It’s always a good idea to be careful about what you say online, and it seems that notion goes for your robot creations, too. Dutch developer Jeffrey van der Goot received a visit from the police after one of his Twitter accounts appeared to contain a death threat involving an event in Van der Goot’s hometown of Amsterdam. The Law & Order twist that you didn’t see coming? The post was actually from Van der Goot’s automated posting bot.
The bot in question, which Van der Goot has subsequently shut down, took portions of his previous tweets and tried to combine them into sentences that seem to make sense. (You can get a taste for how such a thing would look based on your account via a service like That Can Be My Next Tweet.) Furthermore, the threat in question was, according to Van der Goot, actually contained in a reply to another account–which was also a bot.
Regardless, Van der Goot says that he was told by the police that he was ultimately responsible for said threat, because the bot was posting under his name and using some combinations of his words. That seems like one of those claims that might be tough to actually arrest someone for–at least under my limited knowledge of U.S. law. It also seems like an unfortunate potential defense for people posting actual death threats online: “Oh, it wasn’t me; it was a robot.”
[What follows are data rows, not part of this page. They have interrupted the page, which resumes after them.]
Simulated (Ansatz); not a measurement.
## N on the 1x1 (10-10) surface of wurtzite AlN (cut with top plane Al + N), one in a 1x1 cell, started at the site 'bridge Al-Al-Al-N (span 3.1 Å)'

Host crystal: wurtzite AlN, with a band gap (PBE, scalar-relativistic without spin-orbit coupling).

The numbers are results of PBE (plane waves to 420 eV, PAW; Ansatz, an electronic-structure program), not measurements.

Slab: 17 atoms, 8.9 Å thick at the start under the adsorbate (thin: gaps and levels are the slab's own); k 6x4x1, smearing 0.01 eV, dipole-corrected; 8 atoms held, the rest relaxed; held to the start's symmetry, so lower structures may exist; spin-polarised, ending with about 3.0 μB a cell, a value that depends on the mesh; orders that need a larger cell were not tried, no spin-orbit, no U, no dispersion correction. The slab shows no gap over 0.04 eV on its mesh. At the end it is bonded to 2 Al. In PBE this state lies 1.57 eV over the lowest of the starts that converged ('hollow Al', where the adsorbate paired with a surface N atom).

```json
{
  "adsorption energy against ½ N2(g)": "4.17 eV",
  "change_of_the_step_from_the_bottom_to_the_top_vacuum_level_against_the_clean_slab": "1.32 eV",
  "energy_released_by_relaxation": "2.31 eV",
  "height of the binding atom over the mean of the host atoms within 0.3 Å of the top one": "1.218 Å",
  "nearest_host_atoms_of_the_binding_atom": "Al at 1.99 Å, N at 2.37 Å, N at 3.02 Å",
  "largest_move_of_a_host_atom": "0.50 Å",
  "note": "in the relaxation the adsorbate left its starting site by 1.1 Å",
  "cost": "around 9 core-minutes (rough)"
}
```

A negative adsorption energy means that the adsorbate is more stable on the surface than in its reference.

That said, it’s hard to fault the police for taking the threat seriously. In fact, there are plenty of cases in which law enforcement should have taken online death threats more seriously. The threat of bot-on-bot violence may seem comical, but there are plenty of legitimate cases of people being harassed and threatened online, and Twitter itself has taken substantial flack for not responding to threats and harassment as well as they should.
Van der Goot did not himself write the bot software. That was created by a French developer, who reported feeling “kinda scared” about the ultimate legal impact.